Dr. Ahmed, you’re a co-founder of all new innovation units at Rohde & Schwarz – from the Inno Funnel to the Inno Lab. How are these different units connected?
You can think of the Inno Funnel as a primary funnel into which the product and business ideas of our employees can flow. If an idea is submitted in the funnel, the Inno Hub then provides intensive assistance in evaluating it and presenting it to the Inno Board. If the Inno Board wishes to take the idea forward, a business case is then developed for it to determine its potential and the necessary costs. For persuasive business cases, the Inno Lab then prepares a “proof of concept”. “Rapid prototypes” will be used in this process to test whether the idea is practicable – whether it will fly. If all these measures suggest that the idea is promising, the know-how gained will be provided to the relevant subdivisions for the purpose of enabling a new product development.
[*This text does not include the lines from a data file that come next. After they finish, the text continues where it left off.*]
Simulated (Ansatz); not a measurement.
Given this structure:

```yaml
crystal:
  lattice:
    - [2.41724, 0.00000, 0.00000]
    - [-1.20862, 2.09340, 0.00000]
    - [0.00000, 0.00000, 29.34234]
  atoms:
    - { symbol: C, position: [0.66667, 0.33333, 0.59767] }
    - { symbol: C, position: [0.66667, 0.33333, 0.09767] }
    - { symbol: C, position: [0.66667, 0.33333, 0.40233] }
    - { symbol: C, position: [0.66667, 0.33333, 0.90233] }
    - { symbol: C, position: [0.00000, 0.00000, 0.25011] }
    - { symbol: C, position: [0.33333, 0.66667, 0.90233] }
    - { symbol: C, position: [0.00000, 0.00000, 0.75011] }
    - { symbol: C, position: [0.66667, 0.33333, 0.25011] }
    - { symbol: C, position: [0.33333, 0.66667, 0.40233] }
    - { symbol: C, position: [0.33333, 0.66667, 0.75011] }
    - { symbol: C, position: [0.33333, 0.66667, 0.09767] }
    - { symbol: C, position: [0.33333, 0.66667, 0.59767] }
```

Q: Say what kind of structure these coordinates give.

Did you feel it was a challenge to launch a new initiative at Rohde & Schwarz that pushes innovation even more strongly?
Yes and no. Rohde & Schwarz has had an infrastructure for dynamic innovative behavior for a long time. And there have always been great programs that dealt with the ideas and innovations of our employees. The great challenge is to establish a process that is embedded throughout the company. We therefore intend to use our Inno Funnel to drive our efforts to ensure that even more use is made of the existing infrastructure and expertise at Rohde & Schwarz.
How are you doing that?
By using the Inno Funnel as a means both to offer financing options and to provide the corresponding manpower. This enables us to test good ideas and, in the best case, to also actually implement them.
What does this manpower look like specifically?
Firstly, there are permanent employees in the Inno Funnel, and secondly, a separate project team is put together for each idea. The process involves selecting employees who would be suitable for a specific project. However, external partners such as universities or research institutes can also be involved. Basically there’s no set recipe – the specific support that is required varies depending on the case.
Does that mean that as a Rohde & Schwarz employee, you can also collaborate in innovation projects outside your own department?
Yes, our infrastructure allows this kind of flexibility, which at the same time offers one great advantage: Employees can gain experience in an extremely wide range of areas as a result, think outside the box, and return to their teams as a new person with a wealth of new knowledge. And incidentally, employees expand their networks, and that’s how we all make a living at the end of the day – by networking.
What motivates you in particular in your work as Director of the Inno Lab?
The culture of openness at Rohde & Schwarz: We are flexible, welcome new ideas and improvements, and want to learn new things. In addition, Rohde & Schwarz is absolutely state of the art – this is the place where fascinating technologies that we use to introduce unique products to the world are developed.